Friday, March 14, 2014

Worbla Armor - Embossed Technique

 Here's a sneak preview of the Diablo III Barbarian Tier 5 armor I am building. All of these pieces were made using a thermoplastic called Worbla.

One reason you might use Worbla instead of Wonderflex to create your cosplay armor is in the unique ways that you can manipulate Worbla.

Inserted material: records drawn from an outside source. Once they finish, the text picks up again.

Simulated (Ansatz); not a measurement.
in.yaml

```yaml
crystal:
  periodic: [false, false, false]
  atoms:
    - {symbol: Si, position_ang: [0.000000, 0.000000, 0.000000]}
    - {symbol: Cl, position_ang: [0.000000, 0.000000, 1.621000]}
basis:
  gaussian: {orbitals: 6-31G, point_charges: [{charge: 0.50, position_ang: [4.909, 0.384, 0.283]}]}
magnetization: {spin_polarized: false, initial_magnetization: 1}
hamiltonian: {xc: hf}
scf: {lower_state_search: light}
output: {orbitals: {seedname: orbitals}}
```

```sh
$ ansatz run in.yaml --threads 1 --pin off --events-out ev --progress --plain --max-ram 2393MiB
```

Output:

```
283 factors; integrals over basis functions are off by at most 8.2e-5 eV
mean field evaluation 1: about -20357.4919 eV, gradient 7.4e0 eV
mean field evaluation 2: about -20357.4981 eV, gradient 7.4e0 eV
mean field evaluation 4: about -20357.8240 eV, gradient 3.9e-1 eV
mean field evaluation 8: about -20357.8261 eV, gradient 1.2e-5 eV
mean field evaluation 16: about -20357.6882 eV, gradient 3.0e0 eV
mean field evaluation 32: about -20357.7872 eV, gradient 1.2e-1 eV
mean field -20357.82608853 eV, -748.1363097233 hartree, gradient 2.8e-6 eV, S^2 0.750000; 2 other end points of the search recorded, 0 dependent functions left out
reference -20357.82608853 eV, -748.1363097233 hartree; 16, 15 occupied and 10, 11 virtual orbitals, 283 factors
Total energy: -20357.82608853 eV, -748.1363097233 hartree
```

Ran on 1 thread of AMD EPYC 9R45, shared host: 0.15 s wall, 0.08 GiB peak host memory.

Here's how I create a embossed look on Worbla armor. This technique is more cost-effective than layering extra Worbla on top. Instead, you are layering your less-expensive (and easier-to-cut) craft foam.
You need:
Sheets of craft foam (in two contrasting colors)
Worbla (available from or
Heat Gun
A pointy wooden tool
Sharpie for drawing your design
Good scissors
Elmer’s glue
A surface to work on that the Worbla will not stick to (I use a piece of glass shelving from IKEA)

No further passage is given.